In the 2008 Bertha Bassam Lecture, David Weinberger points out that over the past several centuries we have come to equate credibility with objectivity and impartiality, but that the rise of the Internet is eroding this equation (italics added by me):
Because it shows us how the sausage is made, Wikipedia is far more credible. Yet this is exactly the stuff that the Britannica won’t show us because they think it would make them look amateurish and take away from their credibility. But in fact transparency—which is what this is—is the new objectivity. We are not going to trust objectivity. We are not going to trust objectivity unless we can see the discussion that led to it.
Replace “the Britannica” in this quote with “civil service” or “the government” and you see the problem. The values of civil service presume that objectivity and impartiality lead to credibility. Indeed, in many Western democracies this is a core value of civil service: to provide “objective” advice to partisan elected officials. Increasingly, however, this model is breaking down. One reason why demand for open data has resonated within and beyond the tech community is that people aren’t satisfied with seeing the final product; they want the right to see how, and with what, it was made.
Governments will argue they are open, but this is in only a relative sense when compared to private corporations (as opposed to open source projects). Take, for example, Freedom of Information (FOI) requests infrastructure in Canada. Put aside the fact that this system is simultaneously open to abuse, overwhelmed, and outdated. Think about the idea of FOI. The fact that information is by default secret (or functionally secret since it is inaccessible) is itself a powerful indication of how fundamentally opaque the workings of government remain. If information growth is exponential, how much data can the government not only manage but effectively assess the confidentiality of on a regular basis? And at what cost? In a world where open models function with great efficiency, how long before the public loses all confidence?

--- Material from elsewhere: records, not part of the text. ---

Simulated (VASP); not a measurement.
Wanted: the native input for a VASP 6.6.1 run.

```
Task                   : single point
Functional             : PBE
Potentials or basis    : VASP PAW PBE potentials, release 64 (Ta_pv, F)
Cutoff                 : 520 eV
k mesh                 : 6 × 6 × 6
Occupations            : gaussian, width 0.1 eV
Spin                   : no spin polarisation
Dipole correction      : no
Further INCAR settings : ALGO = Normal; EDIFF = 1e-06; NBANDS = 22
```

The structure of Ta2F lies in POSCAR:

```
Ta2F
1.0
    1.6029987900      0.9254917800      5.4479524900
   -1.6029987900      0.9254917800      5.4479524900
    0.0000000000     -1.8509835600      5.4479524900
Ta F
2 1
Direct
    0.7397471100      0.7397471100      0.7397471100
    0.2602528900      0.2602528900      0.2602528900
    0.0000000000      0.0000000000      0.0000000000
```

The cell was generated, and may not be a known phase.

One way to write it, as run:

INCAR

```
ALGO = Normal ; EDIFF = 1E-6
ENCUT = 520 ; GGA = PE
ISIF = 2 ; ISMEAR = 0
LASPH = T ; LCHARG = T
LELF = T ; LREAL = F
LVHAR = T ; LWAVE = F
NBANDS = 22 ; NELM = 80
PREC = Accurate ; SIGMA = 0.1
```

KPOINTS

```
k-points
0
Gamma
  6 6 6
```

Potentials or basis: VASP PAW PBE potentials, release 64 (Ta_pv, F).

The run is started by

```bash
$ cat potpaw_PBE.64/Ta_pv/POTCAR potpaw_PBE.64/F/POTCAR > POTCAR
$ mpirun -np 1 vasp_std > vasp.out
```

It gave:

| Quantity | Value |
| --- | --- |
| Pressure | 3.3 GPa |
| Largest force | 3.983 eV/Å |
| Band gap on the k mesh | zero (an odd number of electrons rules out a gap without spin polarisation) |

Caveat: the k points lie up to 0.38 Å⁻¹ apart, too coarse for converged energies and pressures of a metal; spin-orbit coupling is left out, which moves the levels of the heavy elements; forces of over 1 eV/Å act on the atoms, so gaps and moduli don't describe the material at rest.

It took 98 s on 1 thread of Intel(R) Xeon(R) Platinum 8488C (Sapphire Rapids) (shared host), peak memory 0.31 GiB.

Why does this matter? Because successful platforms are very rarely those that are opaque and self-appointed as credible. Quite the opposite: platforms for innovation work because they are transparent, are accessible, and can be remixed. And yet reorienting governments from an authority model based on objectivity to one based on transparency is possibly one of the single greatest obstacles.
The combination of these four forces—the Coasean collapse, the long tail of public policy, patch culture, and the death of objectivity—is reshaping how governments operate and their relationship with citizens, and is presenting them with an opportunity to establish themselves as platforms for innovation. But they simultaneously serve as enormous challenges to the status quo. Virtually everyone I speak to in government talks about the stress of change and uncertainty they currently experience. This is hardly surprising. Sociologist William Ogburn once noted that social stresses can arise out of the uneven rates of change in different sectors of society. Today, the gap between the government and the private sector (particularly the tech sector) has become enormous.
From the inside, the transition from a civil service that is corporate and opaque to one that is transparent, open, and platform-oriented risks looking like it will be gut-wrenching, challenging, and painful. Reengineering processes, metrics, worldviews, roles, and, above all, a 100-year-old culture and values set deeply embedded within civil service is scary. We all fear change, particularly if we fear that change might erode our influence. Ironically, however, it is the resistance that will erode power and influence. Those governments, and especially those civil services, that embrace these shifts and develop appropriate strategies will discover that they are still influential—just in new and unforeseen ways.